This Week on MIDRATS: “Let’s Talk Missiles” – UPDATED
Join us for Midrats this Sunday, 22 July 2012 on blogtalk radio, where the topic is missiles – ballistic and cruise; and your humble scribe is the guest. Seven months into this year and we have seen much on this front. Pick a theater and you will find ballistic and cruise missiles are at or near the top of the various COCOM’s top 5 concerns. A report released by DoD a few weeks back states in part:
Iran continues to develop ballistic missiles that can range regional adversaries, Israel, and Eastern Europe, including an extended-range variant of the Shahab-3 and a 2,000-krn medium-range ballistic missile, the Ashura. Beyond steady growth in its missile and rocket inventories, Iran has boosted the lethality and effectiveness of existing systems by improving accuracy and developing new sub-munition payloads. – Annual Report on the Military Strength of Iran
At the same time, Iran has also been working at developing forces and tactics that will be used in an anti-access campaign to close the Strait of Hormuz and threaten regional naval and land forces should it decide to retaliate against growing sanctions over its nuclear program.

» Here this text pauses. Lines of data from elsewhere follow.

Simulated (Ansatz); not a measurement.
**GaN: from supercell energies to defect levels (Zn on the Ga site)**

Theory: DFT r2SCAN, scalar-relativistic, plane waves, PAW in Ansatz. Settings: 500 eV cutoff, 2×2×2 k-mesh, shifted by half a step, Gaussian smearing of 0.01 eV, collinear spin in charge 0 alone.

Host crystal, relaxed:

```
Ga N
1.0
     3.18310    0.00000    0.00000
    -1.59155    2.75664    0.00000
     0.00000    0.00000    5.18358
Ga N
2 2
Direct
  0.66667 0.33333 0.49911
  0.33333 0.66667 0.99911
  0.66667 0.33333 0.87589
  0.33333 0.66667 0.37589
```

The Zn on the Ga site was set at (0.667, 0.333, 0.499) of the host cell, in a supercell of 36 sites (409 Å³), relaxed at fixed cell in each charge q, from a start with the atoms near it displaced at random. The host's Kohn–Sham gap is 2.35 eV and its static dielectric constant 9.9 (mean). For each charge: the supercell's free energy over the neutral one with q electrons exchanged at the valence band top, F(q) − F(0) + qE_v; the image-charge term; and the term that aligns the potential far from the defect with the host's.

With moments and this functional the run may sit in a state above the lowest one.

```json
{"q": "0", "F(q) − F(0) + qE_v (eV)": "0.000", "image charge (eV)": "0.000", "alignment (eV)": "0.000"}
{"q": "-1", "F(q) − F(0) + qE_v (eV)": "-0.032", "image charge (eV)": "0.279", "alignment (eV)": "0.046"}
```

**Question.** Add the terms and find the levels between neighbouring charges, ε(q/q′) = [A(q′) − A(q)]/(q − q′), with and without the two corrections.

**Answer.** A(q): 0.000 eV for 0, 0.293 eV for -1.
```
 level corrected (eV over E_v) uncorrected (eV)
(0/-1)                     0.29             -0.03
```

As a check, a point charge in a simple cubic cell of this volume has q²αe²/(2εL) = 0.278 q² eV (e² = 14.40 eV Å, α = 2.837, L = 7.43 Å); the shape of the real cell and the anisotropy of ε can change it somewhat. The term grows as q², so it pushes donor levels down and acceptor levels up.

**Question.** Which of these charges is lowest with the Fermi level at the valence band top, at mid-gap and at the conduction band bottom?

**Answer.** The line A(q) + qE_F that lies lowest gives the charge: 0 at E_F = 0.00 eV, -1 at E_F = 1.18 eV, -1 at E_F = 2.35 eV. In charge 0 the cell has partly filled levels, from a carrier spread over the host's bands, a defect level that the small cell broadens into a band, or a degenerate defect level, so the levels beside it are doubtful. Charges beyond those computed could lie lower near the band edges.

In the Pacific, besides the world’s largest and most robust program in developing and deploying a range of ballistic missiles from short- to inter-continental, they are likewise building a range of cruise missiles for land-attack and anti-ship that are both formidable in number and capability:
The PLA is acquiring large numbers of highly accurate, domestically built cruise missiles, and has previously acquired large numbers of Russian ones. These include the domestically produced, ground- launched CJ-10 land-attack cruise missile (LACM); the domestically produced ground- and ship-launched YJ-62 anti-ship cruise missile (ASCM); the Russian SS-N-22/SUNBURN supersonic ASCM, which is fitted on China’s SOVREMENNY-class guided missile destroyers; and the Russian SS-N-27B/SIZZLER supersonic ASCM on China’s Russian-built KILO-class diesel-powered attack submarines. – Annual Report to Congress: Military and Security Developments Involving the People’s Republic of China, May 2012
If past practice is prologue, we can expect to see domestic variants of the Russian-sourced cruise missiles in the near future (witness the SU-27 v. J-11). Again, all part of a larger Advanced-A2/AD strategy being put into play as we in turn conduct the “Pacific pivot”. And need we mention Syria, with its inventory of missiles and extensive chemical weapons arsenal, teetering on the brink of chaos and their practice of passing missiles to Hezbollah?
Joint ventures of the sort between Russia and India that yielded the BrahMOS ASCM/LACM will increasingly become more common. And with a world increasingly awash in growing numbers of ballistic and cruise missiles, how long before a non-state actor obtains, and uses, these sophisticated, technical weapons systems? Oh wait – that’s already happened. Just ask the Israeli navy…
Oh, and did I mention hypersonics too?
Today’s warfighters find themselves in a complex, multi-layered and highly nuanced threat environment – one that parallels the multi-polar world that has emerged in the past two decades. Successfully operating in this environment will require that we open the aperture on kinetic and non-kinetic solutions and take an integrated approach to air and missile defense.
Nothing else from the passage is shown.